It is with pleasure and great excitement that VINCO hosts the 2021 South African Visual Arts Historians conference. This is the first year that the conference is hosted by NWU and it is the first year that SAVAH goes virtual.
While the ViNCO team regrettably can’t welcome the delegates to the campus in Potchefstroom and we won’t be meeting face to face, working in a virtual platform has offered new possibilities for the ways we present and engage with visual arts historical scholarship. The relative ease and affordability of connecting remotely also afforded us greater scope for seminars and workshops held with local and international participants in the run-up to the conference.
This year’s theme, Untold Stories, attracted a diverse array of topics and methodological approaches, including several proposals by artists-scholars who reflect on their own practice. The theme for this year’s conference, which relates directly to ViNCO’s research focus on exploring visual narratives, emerged from critical conversations around the work that artists, art historians and visual culture theorists do: we uncover and engage with the stories of others, and in the process we tell our own stories, creating new ways of narrating experience.

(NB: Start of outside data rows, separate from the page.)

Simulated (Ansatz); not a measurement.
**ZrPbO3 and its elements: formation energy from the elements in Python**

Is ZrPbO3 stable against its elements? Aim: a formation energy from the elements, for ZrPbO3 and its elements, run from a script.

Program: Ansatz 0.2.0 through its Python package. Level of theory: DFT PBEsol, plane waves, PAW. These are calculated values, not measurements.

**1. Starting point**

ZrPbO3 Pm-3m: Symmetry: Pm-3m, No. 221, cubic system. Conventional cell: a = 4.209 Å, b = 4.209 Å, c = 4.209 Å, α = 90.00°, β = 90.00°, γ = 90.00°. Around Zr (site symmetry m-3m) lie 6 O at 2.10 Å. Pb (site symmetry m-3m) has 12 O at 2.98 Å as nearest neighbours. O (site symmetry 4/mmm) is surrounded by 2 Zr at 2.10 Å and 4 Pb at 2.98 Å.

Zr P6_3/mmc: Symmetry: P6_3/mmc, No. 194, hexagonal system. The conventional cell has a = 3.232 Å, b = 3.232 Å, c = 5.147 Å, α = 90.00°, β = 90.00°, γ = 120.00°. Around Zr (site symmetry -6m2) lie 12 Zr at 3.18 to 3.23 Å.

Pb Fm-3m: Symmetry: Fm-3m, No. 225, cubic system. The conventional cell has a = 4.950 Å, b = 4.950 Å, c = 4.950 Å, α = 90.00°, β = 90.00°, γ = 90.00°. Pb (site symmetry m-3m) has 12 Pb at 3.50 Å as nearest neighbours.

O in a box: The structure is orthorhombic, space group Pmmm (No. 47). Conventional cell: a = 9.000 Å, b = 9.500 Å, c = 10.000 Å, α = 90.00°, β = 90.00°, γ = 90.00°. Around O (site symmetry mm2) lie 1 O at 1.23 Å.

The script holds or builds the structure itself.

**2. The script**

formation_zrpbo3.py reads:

Keynote speakers, curator and art historian, Christine Eyene and artist, Senzeni Marasela, will engage the theme of Untold Stories in terms of their own research and practice. Christine Eyene’s keynote address will focus on Black representation in the work of photographer George Hallett (1942-2020), bridging South African and Diasporic visual narratives through iconography and aesthetics, the transmission of images across generations, and the methods of resistance to institutional erasure through the formation of independent forms of archives. Senzeni Marasela is a cross-disciplinary artist who explores photography, video, prints, and mixed-medium installations involving textiles and embroidery. Her work deals with history, memory, and personal narrative, emphasising historical gaps and overlooked figures. Her SAVAH keynote will focus on her artistic practice and the body of work Commemorating Marikana.
ViNCO and SAVAH believe strongly in supporting post graduate students and emerging academics to join the scholarly conversation. We therefore raised funds to award six conference participation grants to postgraduate students whose abstracts were accepted but who did not have institutional funding to attend the conference. Huge congratulations to Nocebo Bucibo, Manuela Holzer, Andrew Sutherland, Abri de Swart, Catherina de Klerk and Heidi Sincuba, the recipients of the competitive 2021 SAVAH/ ViNCO Conference Participation Grants. Part of the grant included a series of pre-conference academic skills development workshops, facilitated by Dr Irene Bronner.
SAVAH is grateful for the National Research Foundation Knowledge Interchange and Collaboration Grant that provided us with the funds to host our conference speakers, finance technical support of the virtual conference, hold pre-conference workshops for emerging scholars and the Untold Stories exhibition. We are grateful to Prof. Mirna Nel, the Deputy-Dean, Research and Innovation, Faculty of Humanities, North-West University, for generous financial support of the conference.
KEYNOTE ADDRESS 1: Christine Eyene. Looking at the art of today through the archive of yesterday. 29 September 2022
KEYNOTE ADDRESS 2: Senzeni Marasela. Untold Stories: Theodorah's journey, remembering Johannesburg and Marikana. 30 September 2022.